Gingrich the reviewer/wonk is an optimist, but not a fool. One of the first novels he reviewed after 9/11 was Humphrey Hawksley's Dragon Strike, a novel about a fictional war between Pakistan and China. He gave it four stars, but the title of the review is "Unlikely Scenario Post 9/11." "The recent terrorist attacks on America make this novel slightly less likely," Gingrich says, "because we are almost certainly going to see a stronger American military and a closer American relationship with Pakistan, which will have a stabilizing influence."
But real-time political policy didn't feature too much in Gingrich's reviews. It may have been that the short blurb-plus-instant-thought format restricted what he could say. Only occasionally did he really let loose with an essay, and it was typically a reaction to some sweeping work of history. Gingrich fell in love with Victor Davis Hanson's Carnage and Culture: Landmark Battles in the Rise of Western Power, "a book any sophisticated student of war or any citizen concerned about the role of warfare in national survival would want to read."

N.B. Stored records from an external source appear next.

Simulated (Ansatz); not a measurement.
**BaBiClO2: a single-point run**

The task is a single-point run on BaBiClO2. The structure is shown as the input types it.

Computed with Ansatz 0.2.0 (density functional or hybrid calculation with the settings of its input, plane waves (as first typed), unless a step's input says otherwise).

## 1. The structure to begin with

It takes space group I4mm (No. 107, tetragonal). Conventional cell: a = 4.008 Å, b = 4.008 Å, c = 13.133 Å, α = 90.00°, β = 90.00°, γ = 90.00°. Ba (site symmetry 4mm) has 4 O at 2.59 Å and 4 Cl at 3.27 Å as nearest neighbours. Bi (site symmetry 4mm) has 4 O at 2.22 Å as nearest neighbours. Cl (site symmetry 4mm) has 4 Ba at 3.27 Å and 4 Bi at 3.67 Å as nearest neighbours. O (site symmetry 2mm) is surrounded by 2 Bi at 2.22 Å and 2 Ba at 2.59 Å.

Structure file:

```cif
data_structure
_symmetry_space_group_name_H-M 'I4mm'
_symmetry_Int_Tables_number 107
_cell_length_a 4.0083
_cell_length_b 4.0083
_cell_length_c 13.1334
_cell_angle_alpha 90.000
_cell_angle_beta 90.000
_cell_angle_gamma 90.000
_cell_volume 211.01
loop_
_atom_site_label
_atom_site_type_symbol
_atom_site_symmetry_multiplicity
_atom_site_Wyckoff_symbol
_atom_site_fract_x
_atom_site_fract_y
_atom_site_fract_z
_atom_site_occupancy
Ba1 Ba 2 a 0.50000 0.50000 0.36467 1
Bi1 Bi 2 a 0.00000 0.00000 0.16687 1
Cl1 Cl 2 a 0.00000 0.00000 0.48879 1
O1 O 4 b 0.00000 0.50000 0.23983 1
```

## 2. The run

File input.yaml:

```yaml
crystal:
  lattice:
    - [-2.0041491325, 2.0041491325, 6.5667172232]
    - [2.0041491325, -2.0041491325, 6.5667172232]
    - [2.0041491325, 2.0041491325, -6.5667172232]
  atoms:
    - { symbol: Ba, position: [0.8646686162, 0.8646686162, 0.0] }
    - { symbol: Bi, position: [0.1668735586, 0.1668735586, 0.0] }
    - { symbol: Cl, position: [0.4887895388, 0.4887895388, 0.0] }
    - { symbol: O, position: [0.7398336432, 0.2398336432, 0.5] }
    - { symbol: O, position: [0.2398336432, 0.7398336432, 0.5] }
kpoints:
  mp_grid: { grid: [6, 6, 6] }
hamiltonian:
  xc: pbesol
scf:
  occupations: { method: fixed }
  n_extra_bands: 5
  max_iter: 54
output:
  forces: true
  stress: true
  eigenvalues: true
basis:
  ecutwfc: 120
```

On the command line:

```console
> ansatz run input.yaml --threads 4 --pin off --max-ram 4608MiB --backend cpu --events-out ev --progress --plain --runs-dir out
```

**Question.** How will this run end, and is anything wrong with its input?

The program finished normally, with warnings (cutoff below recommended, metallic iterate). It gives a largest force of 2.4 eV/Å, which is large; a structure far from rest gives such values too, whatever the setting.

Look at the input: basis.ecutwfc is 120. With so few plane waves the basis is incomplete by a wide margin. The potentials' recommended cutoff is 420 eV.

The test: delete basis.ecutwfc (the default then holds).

Whenever he encountered a history that lent strength to his theories about the tort law threat, he gushed. Norman Cantor's history of the bubonic plague revealed something: "The upper class in the middle ages spent an enormous amount of energy contracting, suing and maneuvering in the legal system." Larry Kramer's The People Themselves, published in 2004, would "change history," Gingrich writes, with everything it revealed about the abuses of the law.
Gingrich was often frustrated by stuff like this. He generally liked Atlantis Found, one of Clive Cussler's Dirk Pitt novels. Reading it shortly after 9/11, though, he wondered whether Cussler had punted on his choice of villains. "It is fascinating," Gingrich writes, "that there are far more novels about totally improbable Nazi revenge than there are about tragically real Islamic medieval terrorism and there are far more novels about bad Germans 56 years after the Second World War than there are about all too real current acts of terror against Israel and the West or for that matter the terrorists who seek to destabilize India, the Philippines, Indonesia, etc."
There are plenty of thriller reviews in the Gingrich archives, and a few big pop science books about string theory and the Internet. These reviews are more revealing than the policy wonk stuff, which isn't surprising. We're talking about the politician who, in To Renew America, mentioned the influence of Toynbee's A Study of History in the same paragraph as Isaac Asimov's Foundation novels. Thrills and speculative fiction can, to use a favorite Gingrich phrase, "stretch the mind." It might not make sense when you hear Gingrich warning of the danger of electro-magnetic pulse attacks or making analogies between World War II and multiple current conflicts. It makes more sense when you see what fiction he reads.
"If at some future time we discover that someone really vicious has acquired a very advanced weapon system by bribing a disgruntled military member of a decaying system," Gingrich writes in 2002 review, "we should not be surprised if we read Kilo Option."
By the time he wrapped up his reviewing career, Gingrich seemed frustrated. The long-term strategic threats of radical Islam or loose nukes should have been so obvious. The worst-case scenarios had been spelled out by countless novelists many times. By 2007, when he launched American Solutions, he could be confident that no one else in politics knew what he knew; no one else had spent so much time in exile.
The way to look at his political comeback today? Don't think of him as a candidate. Think of him as Miles Bennell at the end of The Invasion of the Body Snatchers, mind full of disaster scenarios that only he has seen, screaming at motorists: If you don't listento me, he's shouting, you're next.